Día de las Gracias

Traditional tastes merge on Thanksgiving

Yes, it's true. Once, a very, very long time ago, I got married to a good ol' boy from Kentucky. His mama spoke with a thick accent and his daddy talked like Archie Bunker. When Randy's father first met me, he turned to his son and genuinely asked, "Where in the hell is she from?" Thoughts of bringing little baby rednecks into the world quickly ran through my head.

Eventually I became the apple of his daddy's eye, and his mother taught me to make a mean biscuits and gravy. Although no little rednecks came to be.

My first Thanksgiving as the new Mrs. Hamilton was exciting. My mother, father, grandmother, sister, brothers and even some cousins were all coming over. With a long shopping list in hand, off I went. I hit every specialty store, butcher, market, bakery, you name it. This was my first Thanksgiving and I was going to make my mother proud, for she had taught me well.

The table was set in my best new-bride's dinnerware, table settings, tablecloth and flowers. My large Mexican family filled most of the extended table. Poor Randy, unable to communicate in Spanish, tried to make small talk with his new in-laws.

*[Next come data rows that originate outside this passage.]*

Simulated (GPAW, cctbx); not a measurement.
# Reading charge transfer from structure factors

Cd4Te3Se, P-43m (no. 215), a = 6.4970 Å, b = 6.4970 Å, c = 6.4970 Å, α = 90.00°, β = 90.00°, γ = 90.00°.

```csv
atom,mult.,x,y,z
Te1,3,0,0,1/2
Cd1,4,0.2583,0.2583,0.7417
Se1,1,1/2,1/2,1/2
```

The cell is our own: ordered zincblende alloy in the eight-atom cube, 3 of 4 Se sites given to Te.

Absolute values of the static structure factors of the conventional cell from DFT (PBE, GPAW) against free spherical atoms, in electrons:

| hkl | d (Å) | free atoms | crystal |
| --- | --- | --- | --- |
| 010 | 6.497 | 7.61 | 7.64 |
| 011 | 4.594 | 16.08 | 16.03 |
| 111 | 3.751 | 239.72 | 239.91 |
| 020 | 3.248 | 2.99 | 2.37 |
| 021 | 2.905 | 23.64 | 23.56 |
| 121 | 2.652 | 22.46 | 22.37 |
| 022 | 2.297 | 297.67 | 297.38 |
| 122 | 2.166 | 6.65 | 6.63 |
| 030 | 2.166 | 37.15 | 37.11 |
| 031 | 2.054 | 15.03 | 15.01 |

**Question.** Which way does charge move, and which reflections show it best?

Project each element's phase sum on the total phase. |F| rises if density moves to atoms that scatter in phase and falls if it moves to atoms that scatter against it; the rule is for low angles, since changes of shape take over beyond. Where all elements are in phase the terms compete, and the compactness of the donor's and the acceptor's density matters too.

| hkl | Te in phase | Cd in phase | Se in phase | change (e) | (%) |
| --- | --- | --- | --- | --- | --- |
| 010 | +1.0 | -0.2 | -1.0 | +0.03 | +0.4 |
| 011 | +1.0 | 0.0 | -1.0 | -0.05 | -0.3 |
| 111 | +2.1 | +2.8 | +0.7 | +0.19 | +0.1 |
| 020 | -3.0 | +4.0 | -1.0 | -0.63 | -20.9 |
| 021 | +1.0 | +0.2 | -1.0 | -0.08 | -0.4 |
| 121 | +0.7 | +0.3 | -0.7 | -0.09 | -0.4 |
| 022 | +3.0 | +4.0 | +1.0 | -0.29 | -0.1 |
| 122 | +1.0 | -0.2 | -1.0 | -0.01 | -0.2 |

Now came my turn to shine. Far from being a future chef, I put out an impressive and lavish Thanksgiving spread. The accolades freely flowed from my family as they passed the food around. "Just like mom's," my father proudly said.

As I looked over to my new husband, I noticed a confused and sad look. He gently leaned over and asked, "Where are the cranberries?"

"Cranberry, what is that?" I innocently replied.

You see, when the Salcido family ate turkey, our menu consisted of something like this: chipotle and honey glazed turkey with a roasted jalapeño and corn stuffing, habanero gravy, green rice with cilantro and mint, green beans with onion, garlic, serrano peppers and scrambled egg, chile de arbol salsa and, for dessert, flan and capirotada.

Interracial Thanksgiving can be a real culinary treat. I think of it as the best of both worlds. Remember, Mexico never had chicken until the Europeans brought the bird to America. The national bird was indeed turkey. Mole was traditionally eaten with turkey instead of chicken.

I no longer have my extended family from Kentucky. However, I now know what cranberries are. In fact, we include them in every Thanksgiving meal the Salcido family enjoys together -- cranberry salsa made with hot serrano peppers, onions, cilantro and lime juice.

Maybe if I had known about them before, I would still be married. (I doubt it!)

Silvana Salcido Esparza is a local chef and restaurant owner.